Notes on a wedding
Two billion people. By pretty much any standard, that is a lot of folk. Prurience or fleeting interest cannot be the reason that fully two billion viewers tune in to an event. Plainly, the Royal Family is held in very high esteem throughout the world.
As I watched the wedding unfold on television and looked at the Internet before and after the ceremony, I was struck by a realisation: cynicism is no more sophisticated than credulous acceptance. They are both default responses which have little merit. Give me intellectual enquiry and true, gut instinct over cynicism any day.
Intellectually, there is a straightforward case to be made for the Monarchy. It provides continuity (and successive Prime Ministers have relied on the Queen's institutional memory). It works for us to have our nation personified by someone who transcends party politics. It is stable. It bonds us with other countries in the Commonwealth and no longer creates a schism with other nations - consider how Americans delighted in what happened yesterday. Even the French did. It is highly cost-effective, and many royals devote themselves to various forms of hugely worthwhile public service.
But, surely, there is a place for a visceral response too, isn't there? To swell with pride that we do pomp and ceremony better than anyone, to be reminded that the Union Flag could never be the preserve of bigots, to gaze fondly at Prince William as he tries not to giggle, to say that yes, Catherine really is beautiful and to smile quietly at the thought that this rainy little island is admired so widely.
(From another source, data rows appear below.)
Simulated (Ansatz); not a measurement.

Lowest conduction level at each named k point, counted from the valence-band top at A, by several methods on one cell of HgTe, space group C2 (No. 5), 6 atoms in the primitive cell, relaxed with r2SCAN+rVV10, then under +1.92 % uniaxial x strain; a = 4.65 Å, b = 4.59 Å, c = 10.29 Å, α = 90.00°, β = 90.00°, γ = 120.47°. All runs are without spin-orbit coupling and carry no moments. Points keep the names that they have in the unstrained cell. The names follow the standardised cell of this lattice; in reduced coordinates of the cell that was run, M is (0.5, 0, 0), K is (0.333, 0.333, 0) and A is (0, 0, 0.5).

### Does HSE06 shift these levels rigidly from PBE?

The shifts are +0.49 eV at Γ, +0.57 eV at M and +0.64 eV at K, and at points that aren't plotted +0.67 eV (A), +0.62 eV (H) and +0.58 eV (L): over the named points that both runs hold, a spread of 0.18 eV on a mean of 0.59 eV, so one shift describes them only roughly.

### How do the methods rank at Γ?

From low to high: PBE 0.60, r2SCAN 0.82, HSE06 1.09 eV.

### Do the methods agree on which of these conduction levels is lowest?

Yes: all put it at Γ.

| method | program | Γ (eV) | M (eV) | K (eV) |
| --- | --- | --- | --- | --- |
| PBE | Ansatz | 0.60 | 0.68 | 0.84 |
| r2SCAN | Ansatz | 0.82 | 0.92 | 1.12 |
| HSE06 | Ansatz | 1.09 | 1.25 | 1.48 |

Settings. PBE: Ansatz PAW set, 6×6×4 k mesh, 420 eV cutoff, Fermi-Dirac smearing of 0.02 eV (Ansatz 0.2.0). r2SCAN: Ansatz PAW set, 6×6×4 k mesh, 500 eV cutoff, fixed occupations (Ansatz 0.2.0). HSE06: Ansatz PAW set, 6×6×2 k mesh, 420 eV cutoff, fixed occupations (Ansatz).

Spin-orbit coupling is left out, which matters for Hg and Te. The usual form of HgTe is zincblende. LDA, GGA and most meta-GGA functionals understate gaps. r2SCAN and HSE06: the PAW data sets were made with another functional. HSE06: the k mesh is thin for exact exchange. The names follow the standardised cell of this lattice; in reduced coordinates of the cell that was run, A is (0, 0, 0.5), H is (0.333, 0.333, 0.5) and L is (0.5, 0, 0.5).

I write this in the knowledge that some of you will have a different gut reaction, perhaps of a nauseous nature. Another advantage that our constitutional monarchy affords us is that it is the backdrop to a political system in which dissent is not merely tolerated but welcomed. That Huw Edwards waxed lyrical in his commentary and there was an attempt (unsuccessful! They'd have definitely been shifted in China) to move on the selfish oafs who have colonised Parliament Square makes no odds. We have freedom of speech in this country.
So much of the infantile rejection of what we saw yesterday was so obviously, as it were, pre-scripted. As such it was no more original or valuable than the incessant flag-waving of the dippiest royalist - and a lot less charming. And, literally, unbelievable. Someone who says the same things over and over again is likely seeking the reassurance of others - and trying to convince themselves.
If you reflexively oppose everything that someone does, then you are defined by them. That's not listening to your own gut, it's being a distorted echo. If you are uniformly counter-cultural, then you are one of the crowd. Happily we saw yesterday that one crowd is infinitesimally larger than the other.
A well-rounded life certainly must make room for vigorous debate and deep rational thought. Marching to the beat of your own drum is important too. Equally, we must allow ourselves to experience communal joy and uncritical pleasure. A wedding between our future king and his adorable girl seemed as good an opportunity as any.